EP 580,389 describes an exhaust gas purification apparatus capable of
recovering an NOx absorbent poisoned by sulfur oxides (SOx). In contrast
to the present invention, EP 580,389 teaches against the use of fuel cut
means, because at high temperature conditions (i.e., exhaust gas
temperatures greater than 550.degree. C.) SOx poisioning of the NOx
absorbent is promoted.
The present invention offers an advance over known engine strategies in
being able to reactivate the rhodium function of engine exhaust catalysts.
SUMMARY OF THE INVENTION
The present invention describes a method for the reactivation of a
rhodium-containing catalyst having been exposed to high temperatures and
lean-burn conditions, the reactivation comprising the step of introducing
a fuel to create a fuel-rich environment thereby regenerating the rhodium
component of the rhodium-containing catalyst.
Another embodiment of this invention relates to an engine control unit
comprising an engine map which defines a region of engine operation that
once entered and exited after a quick engine deceleration or fuel cut, a
signal is generated to activate means for providing a rich-fuel spike to
regenerate the rhodium component of the rhodium-containing catalyst.
Yet another embodiment of this invention is directed toward a system for
controlling pollutant levels from an engine periodically or substantially
operating in a lean-burn mode and comprising a rhodium-containing
catalyst, the system comprising: (a) means for determining a fuel cut; (b)
means for determining an inlet temperature to the catalyst; (c) means for
determining .lambda.; and (d) means for injecting a fuel or hydrocarbon to
create a fuel-rich environment at the catalyst inlet to regenerate the
rhodium component of the rhodium-containing catalyst after determining a
fuel cut, an inlet temperature to the catalyst equal to or greater than a
preselected temperature, and .lambda. greater than 1.

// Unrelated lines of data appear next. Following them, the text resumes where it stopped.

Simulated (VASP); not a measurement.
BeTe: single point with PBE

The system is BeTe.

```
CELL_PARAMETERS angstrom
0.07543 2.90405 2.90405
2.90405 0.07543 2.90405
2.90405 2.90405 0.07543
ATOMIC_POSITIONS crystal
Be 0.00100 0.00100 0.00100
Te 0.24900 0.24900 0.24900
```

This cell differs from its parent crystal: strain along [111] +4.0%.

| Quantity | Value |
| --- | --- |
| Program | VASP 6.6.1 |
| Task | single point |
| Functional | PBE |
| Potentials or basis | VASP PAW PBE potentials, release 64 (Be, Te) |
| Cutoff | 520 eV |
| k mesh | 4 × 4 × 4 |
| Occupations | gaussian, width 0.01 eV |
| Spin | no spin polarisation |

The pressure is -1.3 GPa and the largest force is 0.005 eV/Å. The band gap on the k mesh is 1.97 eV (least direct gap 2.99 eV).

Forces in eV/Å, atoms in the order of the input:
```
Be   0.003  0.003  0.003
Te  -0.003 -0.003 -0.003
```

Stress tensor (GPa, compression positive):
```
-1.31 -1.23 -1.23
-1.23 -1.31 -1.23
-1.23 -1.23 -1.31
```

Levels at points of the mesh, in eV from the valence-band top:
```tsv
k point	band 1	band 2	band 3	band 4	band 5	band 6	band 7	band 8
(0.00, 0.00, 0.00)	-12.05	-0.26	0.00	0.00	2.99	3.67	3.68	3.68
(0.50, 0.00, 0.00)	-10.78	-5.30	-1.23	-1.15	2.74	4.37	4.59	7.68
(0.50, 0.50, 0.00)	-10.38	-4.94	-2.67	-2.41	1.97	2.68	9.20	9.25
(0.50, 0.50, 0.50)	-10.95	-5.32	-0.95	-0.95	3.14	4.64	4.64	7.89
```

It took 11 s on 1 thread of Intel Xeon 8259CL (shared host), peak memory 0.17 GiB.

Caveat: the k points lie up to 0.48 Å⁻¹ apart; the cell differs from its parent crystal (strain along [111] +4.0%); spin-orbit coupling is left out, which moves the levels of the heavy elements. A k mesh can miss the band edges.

Advantages of this invention enable existing NOx catalysts to be employed
in partial-lean burn or full-lean burn applications. NOx catalysts are
known in the art to significantly deactivate when exposed to high
temperature, excess oxygen conditions. The level of deactivation is such
that Nox emission standards cannot be met. Implementation of the invention
places the NOx catalyst in a state whereby high pollutant conversion
performance can be achieved comparable or exceeding performance observed
at stoichiometric air-to-fuel ratios with the benefits of lean-burn engine
fuel economy. Thus, the unexpected result is that performance nearly
equivalent to that measured under thermal deactivation conditions is
obtainable (i.e., recovery of catalyst performance due to oxidation
deactivation is possible). Furthermore, this invention may enable
conventional NOx catalysts to survive all conceivable normal operating
modes for partial-lean burn vehicles, and perhaps direct injection engine
vehicles.
BRIEF DESCRIPTION OF THE DRAWINGS
FIG. 1 is a representation of an engine map typically found in an engine
control unit.
FIG. 2A and FIG. 2B depict an illustrative control alogrithm characteristic
of the present invention.
FIG. 3 depicts performance of a first rhodium-containing catalyst having
been aged at 750.degree. C. under conditions simulating high temperature
stoichiometric operation, high temperature lean-operation, and high
temperature lean followed by regeneration operation.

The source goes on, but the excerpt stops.